Actually, I don’t think the AutoPromise is entirely backwards compatible: if you write code in the “new” style, relying on auto-syncing, it wouldn’t run correctly on older SC versions. You’d have to add a big disclaimer to each method documentation where you need to

1. explain that this returns an AutoPromise
2. tell that this only works on SC version 3.x<

How would you go about updating the tutorials? If you change them to rely on auto-syncing, these would only be valid for SC version 3.x< (And again, you will have the problem of different tutorial versions using the same methods but in different ways.)

Changing the behavior of an existing method will always be a breaking change, no matter how transparent you’re trying it to make.

I think you are talking about the forwards compatibly of older versions, not the backwards compatibility of autopromise — requiring all changes to preserve the forwards compatibility of old versions seems unrealistic and a users expectation that code written on 3.10 should work on 3.2 is also unrealistic, the other way around though is reasonable.

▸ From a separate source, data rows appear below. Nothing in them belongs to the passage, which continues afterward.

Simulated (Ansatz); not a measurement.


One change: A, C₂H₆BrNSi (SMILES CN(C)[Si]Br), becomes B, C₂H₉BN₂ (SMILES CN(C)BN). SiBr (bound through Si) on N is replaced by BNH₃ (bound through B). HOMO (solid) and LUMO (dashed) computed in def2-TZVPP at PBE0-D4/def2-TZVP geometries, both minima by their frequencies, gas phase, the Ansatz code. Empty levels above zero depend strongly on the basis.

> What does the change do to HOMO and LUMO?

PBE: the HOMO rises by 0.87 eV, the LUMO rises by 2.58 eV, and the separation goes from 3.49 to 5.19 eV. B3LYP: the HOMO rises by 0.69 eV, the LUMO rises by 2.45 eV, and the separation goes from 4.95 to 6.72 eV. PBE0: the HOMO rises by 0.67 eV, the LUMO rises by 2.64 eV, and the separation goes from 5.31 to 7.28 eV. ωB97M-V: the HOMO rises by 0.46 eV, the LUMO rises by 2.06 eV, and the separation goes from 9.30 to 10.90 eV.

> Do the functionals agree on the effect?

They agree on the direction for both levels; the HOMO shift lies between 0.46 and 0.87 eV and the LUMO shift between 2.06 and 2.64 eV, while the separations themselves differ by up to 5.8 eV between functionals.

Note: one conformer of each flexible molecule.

What is important is that old (but correct) code still runs, which it should.

Now I’ve got doesNotUnderstandWithKeys I will put together a proof of concept that people can try when I get a chance. @jamshark70 if I make a fork with this change, might you be interested in seeing if your older code still works with it (not asking for detailed bug reports), as I don’t have a large collection of projects to test it on?

I’ll also put forward a proper write up of all the pros and cons and make a formal PR after that.

requiring all changes to preserve the forwards compatibility of old versions seems unrealistic and a users expectation that code written on 3.10 should work on 3.2 is also unrealistic, the other way around though is reasonable.

You’re right in general that we can’t expect newer features to be available in old versions.

Adding new methods does not pose a problem because old versions will fail with an obvious error.

Adding new arguments to a method is already a slippery slope. Ideally, methods already have a forward compatibility layer in place. For example, VSTPlugin.search takes an Event with additional options and I post a warning if that Event contains an option that the current VSTPlugin version does not understand. Another example: some Pd objects or methods take flags and you get an error message if a flag is not recognized.

Changing the behavior of an existing method – even if backwards compatible – is problematic if it can lead to silent failures on older systems. That’s the issue I’m having with your proposal.

For example, a user might see the following in a new tutorial:

b = Buffer.read("foo");
b.numFrames.postln;

Then they might try this in a previous SC version and it would fail silently. How would they even know what’s going on? If they tried to call Buffer.readAsync, they would at least get a clear error and also quickly realize that the method simply does not exist in their version.

All I want to say is that even with a seemingly backwards compatible solution like AutoPromise you’d need a clear migration path.

Again, I would suggest everyone to deeply look at what other programming languages are doing.

Most programming languages handle this very poorly. Elixir (and Erlang) probably handle this well, but then async is kind of the building block of that environment (hey kids - SC4 exists, it just runs on the BEAM and has a different name).

If you don’t care about performance (and for SuperCollider there’s no particular reason that you should), then I’d use yield and thread. Run your ‘async’ code in threads, and use yield to allow the user to get the result from that code at a later date. Then you can add all your other semantics on top of that.

So you could have a method in the base call that is something like ‘async’. Pass async any method and it wraps it in a thread, yields a ‘promise’ (some way to check if the value has completed later, and if so get it, otherwise do some kind of wait). Then you can add your other semantics on top of that.